The way James Comey describes it in his statement to the Senate Select Committee on Intelligence, you can easily imagine the movie. On January 27, Donald Trump invites Comey over for dinner. Expecting there will be others, Comey is unnerved when he realizes that he and the new president are dining alone. Worried that Trump is trying to “create some sort of patronage relationship,” Comey makes a point of saying that he will not be politically “reliable” but will always tell Trump the truth. Trump is not mollified. “I need loyalty. I expect loyalty,” he declares.” Comey says nothing and the conversation moves on.

Near the dinner’s end, Trump returns to the subject: “I need loyalty.” Comey says once again: “You will always get honesty from me.” There’s a pause. Finally, Trump says, “That’s what I want, honest loyalty.”

No phrase better encapsulates the conflict of values between President Trump and the man he later fired. There is no such thing as honest loyalty. “Honesty” derives from the same Latin root as “honor.” It’s an inner-directed ideal. To be honest is to be true to one’s own moral sense. The Oxford English Dictionary defines it as “uprightness of disposition and conduct; integrity, truthfulness, straightforwardness.”

Loyalty is outer-directed. The phrase “X is honest” requires no object. But the phrase “X is loyal” is incomplete until you explain to whom, or what, X is loyal. A 2013 essay in The Stanford Encyclopedia of Philosophy notes that there is a debate over whether someone can “have loyalty to principles or other abstractions.” But loyalty most often describes someone’s relationship to another person or people: a spouse, a partner, a boss, a team, a nation. If honesty means being true to oneself, loyalty means being true to others, even it that requires subordinating what you believe is right. Your best friend cheats on a test and your teacher asks whether she did it. The honest answer is yes. The loyal answer is no.
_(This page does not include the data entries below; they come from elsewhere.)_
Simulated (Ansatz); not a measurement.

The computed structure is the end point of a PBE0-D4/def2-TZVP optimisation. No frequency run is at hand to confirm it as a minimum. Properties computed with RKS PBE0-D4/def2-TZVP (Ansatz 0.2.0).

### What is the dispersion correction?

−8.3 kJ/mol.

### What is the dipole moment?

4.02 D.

It’s not surprising that Comey offered Trump his honesty. Even Comey’s critics acknowledge that he’s motivated by strong, personal convictions about what is right. Maybe to a fault. Before the 2016 election, Comey was most famous for an incident in 2004 when, as acting assistant attorney general, he resisted pressure from the Bush White House to reauthorize a secret surveillance program that he considered illegal. President Obama alluded to that incident when he nominated Comey to run the FBI. It was Comey’s “fierce independence and his deep integrity,” Obama said, that made him “prepared to give up a job he loved rather than be part of something he felt was fundamentally wrong.”

But when the details of the surveillance program later emerged, it turned out that Comey’s objections had been narrower, and more technical, than previously assumed. In a terrific profile earlier this year in Vanity Fair, Bethany McLean quoted a Comey associate as suggesting that the former FBI director sometimes confuses honesty, integrity and honor with “stubbornness, ego” and “self-righteousness.”

Critics see a similar pattern in Comey’s announcement, 11 days before last November’s election, that because the FBI had discovered emails from Hillary Clinton on Anthony Weiner’s computer, it was reopening its investigation into her case. Comey believed he had promised to alert members of Congress if new evidence emerged. But a critic told McLean that Comey should have thought less about his own moral code and more about what was good for the FBI. “I think it was his integrity he was worried about, not the bureau’s, and the bureau’s integrity has suffered a devastating blow as a result of his decision-making,” explained the critic. “He would have protected the bureau by playing it by the book.” In other words, Comey should have been less honest and more loyal.

If Comey has at times valued loyalty too little, Trump values it too much, at least when it comes to the loyalty of others to him. Asked once what a boss should look for when hiring, Trump replied, “The thing that’s most important to me is loyalty.” And since running for president, Trump has repeatedly insisted that Comey and other government officials place loyalty to him above moral scruples and legal constraints. When asked in March of 2016 about reports that military officers might disobey a presidential order to torture, Trump replied, “I’m a leader. If I say do it, they’re going to do it, that’s what leadership is about.”

Trump’s emphasis on loyalty even underpins his foreign policy. “Loyalty,” explains The Stanford Encyclopedia of Philosophy, “is generally seen as a particularistic virtue. That is, it privileges certain groups or individuals.” Previous presidents have paid at least lip service to universal values like democracy and human rights. And they have argued that when people in other nations grow more prosperous and free, the United States benefits too. Trump, by contrast, sees international affairs as zero sum. Again and again he suggests that other countries are ripping America off. And he boasts that, unlike his predecessors, his only loyalty is to the people of the United States.

In his statement to the Senate Intelligence Committee, Comey acknowledges that, “it is possible that we understood the phrase ‘honest loyalty’ differently.” Of course they did. Honest loyalty is an oxymoron. The two words suggest different theories of government, and life. How Americans and their elected representatives determine the relative weight of each may determine the fate of Donald Trump’s presidency.